Rajasthan H.C : Whether, on the facts and in the circumstances of the case, the Tribunal is legally justified in finding that the case of the assessee is covered under the amnesty scheme and that no penalty is leviable in the assessee’s case under s. 271(1)(c) of the IT Act, 1961 ?

High Court Of Rajasthan, Jodhpur Bench

CIT vs. Laxmi Chand

Sections 256(2)

Asst. Year 1982-83, 1983-84, 1984-85, 1985-86

Rajesh Balia & Mohd. Yamin, JJ.

DB IT Ref. Nos. 69 to 72 of 1999

14th March, 2000

Counsel Appeared

Sundeep Bhandawat, for the Applicant : Rajendra Mehta, for the Respondent

ORDER

BY THE COURT

These four applications under s. 256(2) of the IT Act, 1961 (‘the Act’) are directed against the order dt. 29th Dec., 1997, passed by the Tribunal, Jaipur, in Reference Application Nos. 201 to 204 of 1997 filed by the applicant, the CIT, Jodhpur, in respect of the different assessment years levying penalty against the assessee-respondent.

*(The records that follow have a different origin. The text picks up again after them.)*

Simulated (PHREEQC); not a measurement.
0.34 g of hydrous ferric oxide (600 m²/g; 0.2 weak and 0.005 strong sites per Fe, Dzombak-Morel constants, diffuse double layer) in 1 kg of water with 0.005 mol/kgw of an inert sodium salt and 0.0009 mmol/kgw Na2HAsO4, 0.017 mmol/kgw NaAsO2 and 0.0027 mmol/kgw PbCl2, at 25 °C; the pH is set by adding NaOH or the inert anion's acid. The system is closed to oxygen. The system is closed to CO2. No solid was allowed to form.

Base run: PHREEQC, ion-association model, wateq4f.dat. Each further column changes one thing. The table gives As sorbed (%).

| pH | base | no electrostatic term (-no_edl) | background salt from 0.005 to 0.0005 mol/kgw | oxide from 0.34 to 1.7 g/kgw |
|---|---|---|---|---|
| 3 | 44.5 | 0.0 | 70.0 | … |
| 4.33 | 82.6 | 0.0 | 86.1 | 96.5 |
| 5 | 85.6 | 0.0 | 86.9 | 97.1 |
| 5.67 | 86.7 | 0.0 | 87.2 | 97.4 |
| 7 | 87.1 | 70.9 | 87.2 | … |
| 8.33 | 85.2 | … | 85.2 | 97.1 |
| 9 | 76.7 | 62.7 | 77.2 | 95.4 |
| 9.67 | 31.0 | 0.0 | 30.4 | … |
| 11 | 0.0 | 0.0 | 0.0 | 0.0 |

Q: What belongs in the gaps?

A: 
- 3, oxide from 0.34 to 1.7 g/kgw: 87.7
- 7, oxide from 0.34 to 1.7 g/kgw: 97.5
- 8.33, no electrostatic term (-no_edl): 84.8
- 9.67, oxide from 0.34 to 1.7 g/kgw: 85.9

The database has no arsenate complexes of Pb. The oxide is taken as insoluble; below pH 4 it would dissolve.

2. The brief facts of the case are : that a search under s. 132 of the Act was conducted from 12th Dec., 1986 to 15th Dec., 1986, at the premises of Pannalal, father of the respondent-assessee. During the course of that search, certain incriminating documents relating to the assessee’s income were found there, which were seized and sealed. Thereafter, the assessee filed the revised returns of income for the four asst. yrs. 1982-83 to 1985-86, respectively. The assessments were completed under s. 143(3)/147 of the Act on 8th Feb., 1988, and the proceedings under s. 271(1) (c) of the Act were also initiated for levy of penalty for concealment of income and/or particulars of the income. For the two assessment years, the orders of penalty made by the AO were affirmed by the Dy. CIT(A) against which the assessee preferred appeals before the Tribunal and for the two assessment years, the orders of penalty were set aside by the CIT(A), against which the Revenue filed appeals before the Tribunal. The Tribunal accepted the appeals of the assessee and also rejected the appeals of the Revenue relying on the circular issued by the CBDT floating amnesty scheme in voluntary disclosure and issuing clarification about the scheme to those assessees who voluntarily disclose their income and which promised amnesty from penalties. The principal ground on which the Tribunal relied on, is that where search is authorised against one person and any document or valuable articles or assets of the person other than the person against whom search has been authorised are seized from the premises where search has been authorised, he cannot be considered to be a person against whom search has been conducted and he does not fall within the purview of the person against whom concealment is detected until a finding to that effect is reached by the authority concerned in appropriate proceedings. Such a person is not excluded from the purview of availing the benefit of amnesty scheme.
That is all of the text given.